Prime Minister Nawaz Sharif chairing the first cabinet meeting at the PM secretariat.—Online Photo
Prime Minister Nawaz Sharif chairing the first cabinet meeting at the PM secretariat.—Online Photo

ISLAMABAD: Presiding over the first meeting of his cabinet on Monday, Prime Minister Nawaz Sharif gave his ministers a tough talk, asking them to deliver on promises made by the PMLN in its election manifesto, set priorities and targets within two weeks, reduce non-development expenditure by 30 per cent, put the economy back on track, eradicate poverty and minimise loadshedding. He also warned them against failure.

There was pin drop silence as Mr Sharif made the opening remarks at the meeting. He encouraged the ministers to work hard and warned of strict action against anyone found wanting, according to a source privy to the meeting.

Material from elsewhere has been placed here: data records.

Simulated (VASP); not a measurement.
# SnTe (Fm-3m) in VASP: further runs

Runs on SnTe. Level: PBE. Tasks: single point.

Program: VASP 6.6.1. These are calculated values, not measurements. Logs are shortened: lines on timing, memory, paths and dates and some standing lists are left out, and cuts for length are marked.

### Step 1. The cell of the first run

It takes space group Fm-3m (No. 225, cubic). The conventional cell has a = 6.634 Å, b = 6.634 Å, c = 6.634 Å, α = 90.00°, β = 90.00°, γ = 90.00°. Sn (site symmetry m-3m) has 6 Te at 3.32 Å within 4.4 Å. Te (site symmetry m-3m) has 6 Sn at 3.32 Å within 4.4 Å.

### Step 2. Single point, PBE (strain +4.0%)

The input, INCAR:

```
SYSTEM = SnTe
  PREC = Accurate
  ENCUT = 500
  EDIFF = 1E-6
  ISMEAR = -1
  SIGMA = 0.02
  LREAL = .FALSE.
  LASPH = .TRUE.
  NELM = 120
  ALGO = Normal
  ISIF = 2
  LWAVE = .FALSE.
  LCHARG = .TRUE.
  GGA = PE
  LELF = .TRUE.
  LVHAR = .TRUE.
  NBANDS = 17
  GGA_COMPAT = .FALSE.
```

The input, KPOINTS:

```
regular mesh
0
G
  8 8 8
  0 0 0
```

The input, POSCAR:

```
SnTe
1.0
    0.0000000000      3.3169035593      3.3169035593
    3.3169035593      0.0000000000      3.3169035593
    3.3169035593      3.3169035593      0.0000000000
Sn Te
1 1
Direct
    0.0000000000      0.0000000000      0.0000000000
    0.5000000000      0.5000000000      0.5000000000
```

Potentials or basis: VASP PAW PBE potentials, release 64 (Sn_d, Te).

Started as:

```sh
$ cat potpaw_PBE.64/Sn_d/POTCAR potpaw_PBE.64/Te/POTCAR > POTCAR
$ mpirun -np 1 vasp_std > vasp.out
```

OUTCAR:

The source said although it was an introductory sitting, the prime minister used the occasion to candidly put across the message of how he expected the new cabinet to work.

He asked them to set priorities and targets within two weeks and said: “I will review your performance and I will not like you to fail.”

He particularly advised them to study the party’s manifesto and see “what are the commitments the PML-N has made to the people”. He asked them to reduce all non-development expenditures by at least 30 per cent. Talking about the challenges his government is facing at the moment, Mr Sharif said: “We need to put the economy back on track, eradicate poverty, eliminate intolerance and reduce loadshedding, inflation and, above all, isolation at the international level.”

The prime minister repeatedly warned his cabinet colleagues against what he called the culture of lethargy and personal whims and wishes. He said corruption and corrupt practices had severely affected the affairs of the state, adding that his government could meet the challenges if it remained corruption-free.

On the peaceful democratic transition, the prime minister said the people deserved best possible compliments because they had rejected all rumours about delays in elections and participated in the electoral process with great zeal. He underscored the importance of a government with undiluted mandate and said: “Governments with fractured mandate cannot solve any problem. Such governments have to compromise on principles and ideologies and the current state of affairs has no room for making such compromises. People have pinned high hopes on us, so we have to deliver accordingly.”

Mr Sharif also spoke on the massive circular debt and said it was the most immediate challenge which his government would like to address sooner rather than later. He said circular debt had reached the enormous level of Rs503 billion. “Even if we retire this debt there is no guarantee that this will not reappear unless we put in place a comprehensive plan to avert future problems,” he added.

About loadshedding, the prime minister said his government would have to see whether it could set up new plants because thermal power was extremely expensive. At the same time, he said, the government would try to remove line losses and end pilferage. “We will punish all those responsible for this crisis which is causing great discomfort to the people.”

Since the victory of his party in the elections, Mr Sharif has been holding meetings to find a sustainable solution to the power crisis.

He said public sector entities such as PIA and Steel Mills had been haemorrhaging the national economy, adding that his government was exploring the possibility of privatisation and public-private partnerships under the stewardship of competent chief executive officers appointed on merit.

The prime minister didn’t say much about the issue of extremism, militancy and sectarianism. “All efforts will be made to rid the country of these ills.”

Similarly on the issue of drone attacks, he said the government had already taken notice of these and registered its strong protest at an appropriate level. “Drone attacks are a violation of national sovereignty and will never be tolerated.”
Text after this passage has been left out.